Apparently the skeletons originally designated Brontosaurus, then later re-classified as the already-named Apatosaurus, have now been found to differ in so many details that they’re considering re-naming it Brontosaurus:
http://news.yahoo.com/extinct-no-longer-brontosaurus-may-comeback-115118481.html
This doesn’t mean that old rounded head is coming back, though. That head with its straight-up peglike teeth was based on that of Camarasaurus, since the American Museum specimen was lacking a skull. It has become the standard head of Brontosaurus in all those Charles Knight paintings, as well as in movies from the Lost World (1925), through King Kong (1933) , to * The Animal World* and Dinosaurus and, arguably, to King Kong (2005). The real Brontosaurus head, like the Apatosaurus head, looked more buck-toothed, with front teeth extending forward.
Excellent news, as I have long preferred the name Brontosaurus. It’s just cooler, and everybody knows that.
Observe that in the classic screwball comedy, Bringing Up Baby, Cary Grant consistently refers to the beast in question as a Brontosaurus. By contrast, I would bet almost any amount of money that Cary Grant never said the word “Apatosaurus” in his life.
If “Brontosaurus” is good enough for Cary, it’s good enough for me, the scientific community be damned!
Well, as long as the theory of the brontosaurus can stand unassailable — and that’s the important thing — despite the fashion whims of science — Pluto, anyone? — there is little cause to person the ramparts.
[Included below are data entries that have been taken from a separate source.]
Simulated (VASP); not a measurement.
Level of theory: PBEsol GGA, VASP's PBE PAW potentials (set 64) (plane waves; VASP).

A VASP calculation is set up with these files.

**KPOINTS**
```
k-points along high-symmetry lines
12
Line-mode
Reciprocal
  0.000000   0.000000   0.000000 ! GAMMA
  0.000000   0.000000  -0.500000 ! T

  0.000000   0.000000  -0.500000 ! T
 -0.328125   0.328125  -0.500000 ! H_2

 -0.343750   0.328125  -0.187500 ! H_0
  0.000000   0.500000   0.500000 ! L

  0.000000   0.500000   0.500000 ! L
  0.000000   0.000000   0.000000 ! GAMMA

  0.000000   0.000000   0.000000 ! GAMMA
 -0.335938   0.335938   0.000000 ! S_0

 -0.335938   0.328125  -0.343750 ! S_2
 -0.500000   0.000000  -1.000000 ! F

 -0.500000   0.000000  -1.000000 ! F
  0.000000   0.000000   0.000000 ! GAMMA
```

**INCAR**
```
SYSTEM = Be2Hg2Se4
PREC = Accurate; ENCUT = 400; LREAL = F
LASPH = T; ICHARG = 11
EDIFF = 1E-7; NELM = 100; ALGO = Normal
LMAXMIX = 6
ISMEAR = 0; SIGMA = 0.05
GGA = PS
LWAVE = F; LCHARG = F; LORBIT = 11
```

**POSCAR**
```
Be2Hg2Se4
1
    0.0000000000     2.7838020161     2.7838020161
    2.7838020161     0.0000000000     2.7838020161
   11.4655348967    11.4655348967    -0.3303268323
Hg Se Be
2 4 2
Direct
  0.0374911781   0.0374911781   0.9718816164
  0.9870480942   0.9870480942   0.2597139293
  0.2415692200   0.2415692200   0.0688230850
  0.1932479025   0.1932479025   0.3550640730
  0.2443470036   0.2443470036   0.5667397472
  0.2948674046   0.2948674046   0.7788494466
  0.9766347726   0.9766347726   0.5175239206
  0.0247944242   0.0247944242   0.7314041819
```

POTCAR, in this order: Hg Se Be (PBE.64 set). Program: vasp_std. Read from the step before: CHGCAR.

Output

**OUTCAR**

If brontosaurus is good enough for Anne Elk, it’s good enough for me — and it should be good enough for you.
Awww, I thought this was going to be about a crazy cloning plan going on in Japan or Russia or something, my pants were already halfway down. You kids and your click-baity titles !
Hmmm. I liked having the name “Brontosaurus” for the mistake that persisted for so long, and was such an iconic dinosaur-- the Apatosaur skeleton with the Camarasaur head. What are we going to call that now? It’s sort of like “Piltdown Man,” albeit, Brontosaurus was never a hoax, in that it persisted for so long, and affected theory and study and research for so long, it’s hard to just erase it from the record. I understand that the rules of scientific nomenclature dictate that that species, if it is a species, must be called “Brontosaurus,” but what will we call the old mistake?